The authors of the report blame Emaar’s ongoing malaise, which has seen the stock gain just 40 fils in the past 12 months, on sales by retail investors who fail to comprehend the company’s potential.
The company is currently trading at a net asset value that prices in a Dubai property crash, something HSBC describes as highly unlikely.
“We think institutional involvement and improving corporate communication should lead to a strong recovery,” HSBC said in a report on the status of Emaar and its share value.
Emaar closed up 6.6 per cent at Dh12.10 yesterday.
Last year, the market was euphoric about Abu Dhabi players (Aldar, Sorouh) and nervous about an oversupply of real estate in Dubai. In reality, the two markets are essentially one.
But while Aldar and Sorouh have yet to build a track record, Emaar is a global player.
And with 50 per cent of housing controlled by the government, supply can be managed to match demand.
Even if the market were to melt down in Dubai and the company cancelled all future projects and halted construction on unsold developments, theoretically only Dh8.5 would be taken off the target price and Dh6.4 off the estimated 2008 NAV.
The report conveys that most of the negative news is already in the price. The shares-for-land swap has been called off.
Negative earnings revisions – margins to bottom in Q2 2008, it is estimated – should be over. And the Indian IPO was postponed and a lower-than-expected dividend payout has already been made.

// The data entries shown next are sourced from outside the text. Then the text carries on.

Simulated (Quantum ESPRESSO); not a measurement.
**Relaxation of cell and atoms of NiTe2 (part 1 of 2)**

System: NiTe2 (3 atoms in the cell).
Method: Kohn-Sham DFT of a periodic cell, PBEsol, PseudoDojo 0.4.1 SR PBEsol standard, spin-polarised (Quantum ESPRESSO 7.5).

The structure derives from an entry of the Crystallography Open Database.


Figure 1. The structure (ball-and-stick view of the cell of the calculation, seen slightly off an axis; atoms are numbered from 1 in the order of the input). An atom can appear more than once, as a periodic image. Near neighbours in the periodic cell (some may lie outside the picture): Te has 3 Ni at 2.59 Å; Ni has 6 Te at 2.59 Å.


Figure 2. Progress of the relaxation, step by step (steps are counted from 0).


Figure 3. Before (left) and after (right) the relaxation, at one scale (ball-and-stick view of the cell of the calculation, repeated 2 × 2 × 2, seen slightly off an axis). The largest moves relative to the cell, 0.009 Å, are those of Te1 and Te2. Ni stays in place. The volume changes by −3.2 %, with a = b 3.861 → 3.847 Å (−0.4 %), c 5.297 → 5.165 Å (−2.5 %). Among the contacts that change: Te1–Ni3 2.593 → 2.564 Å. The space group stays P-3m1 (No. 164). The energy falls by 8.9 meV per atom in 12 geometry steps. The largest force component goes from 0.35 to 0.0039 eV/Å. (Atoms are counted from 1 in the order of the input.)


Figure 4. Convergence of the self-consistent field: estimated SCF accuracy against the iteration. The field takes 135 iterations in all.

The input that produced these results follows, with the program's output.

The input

The current price seems to ignore potential margin recovery and foreign subsidiaries, HSBC found. Emaar is valued at Dh23, implying a potential total return of 102 per cent. As a result, margins are expected to bottom out in 2008 and should progressively improve over the coming years.
However, increased contributions from other emerging markets (Egypt, Morocco, KSA) are expected to mitigate the struggling US business.